DHEC rejects petition to alter surface water policies

Published in Post and Courier 01/18/2024

Coalition wants to rewrite rules to allow farms to ‘drain rivers’

BY JONAH CHESTER jchester@postandcourier.com

A woman sits on a bridge over the North Fork of the Edisto River in Edisto Gardens park in downtown Orangeburg. Jessica Holdman/Staff

The South Carolina Department of Health and Environmental Control has rejected a petition to change its surface water withdrawal policies.

A coalition of environmental groups contends that policy permits large agricultural operations to siphon dangerously high amounts of water out of the state’s rivers, and that DHEC’s guidelines violate a 2010 law regulating water levels on the state’s rivers and streams.

The Southern Environmental Law Center, representing Friends of the Edisto, American Rivers and the South Carolina Wildlife Federation, filed the petition in December 2023.

The groups contend that DHEC’s “Safe Yield” policy permits large farms to withdraw up to 80 percent of a river’s average annual daily flow.

That’s an amount which they say isn’t actually present in most of the state’s rivers for most of the year, functionally permitting those large agricultural operators to siphon off entire rivers.

In a Jan. 12 response to the groups’ petition, DHEC argued that the petitioners misinterpreted how the department applies its Safe Yield policy and its relationship to safe minimum river flows.

“Because it must be determined before a permit is issued or a registration is acknowledged, the Department consistently and conservatively calculates safe yield based on average annual daily flow that takes into account water availability over time,” department officials wrote in their response.
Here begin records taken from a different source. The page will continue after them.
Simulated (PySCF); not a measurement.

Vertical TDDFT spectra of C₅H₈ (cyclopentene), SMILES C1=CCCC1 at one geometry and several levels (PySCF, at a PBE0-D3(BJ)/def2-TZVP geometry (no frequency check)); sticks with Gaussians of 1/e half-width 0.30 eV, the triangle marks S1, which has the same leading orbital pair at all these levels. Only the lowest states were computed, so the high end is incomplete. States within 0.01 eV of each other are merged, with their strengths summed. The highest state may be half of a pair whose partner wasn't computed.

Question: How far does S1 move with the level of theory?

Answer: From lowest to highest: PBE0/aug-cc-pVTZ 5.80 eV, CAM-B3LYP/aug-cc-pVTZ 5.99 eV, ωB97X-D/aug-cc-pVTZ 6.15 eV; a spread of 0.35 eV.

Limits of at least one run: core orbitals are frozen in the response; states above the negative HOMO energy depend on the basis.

They contend their rules fall squarely within the guidance established by the Surface Water Withdrawal, Permitting Use, and Reporting Act, the law the environmental groups accused DHEC of breaking.

In its petition response, the department didn’t completely close the door to overhauling its rules.

But it contended the process should be handled through legislative action in the South Carolina General Assembly.

“In response to our petition, DHEC stuck its head in the sand and simply ignored the undisputed fact that its rules illegally allow agricultural corporations to drain our rivers completely dry,” SELC senior associate attorney Carl Brzorad wrote in an emailed statement.

“We are evaluating next steps and are determined to hold DHEC to the law passed by our elected representatives, which guarantees water in rivers for families, businesses, and wildlife downstream.”

In its initial petition, the Law Center cited comments from the U.S. Environmental Protection Agency, which contended that DHEC’s Safe Yield Policy “could allow removal of all the water more than half the number of days in the year,” and that it lacked “any discernible sound scientific rationale.”

Similarly, the South Carolina Department of Natural Resources is quoted as saying that “there are glaring inconsistencies between the (Withdrawal) Act and Regulations,” on the exact definition of safe yield, and that “safe yield as used in the Regulations has been divorced from the concept of drought and a constraint on streamflow.”

The department said stakeholder meetings have been held to try to find an alternative method for calculating safe yield, but those meetings failed to find another method that would be a significant improvement over the current one.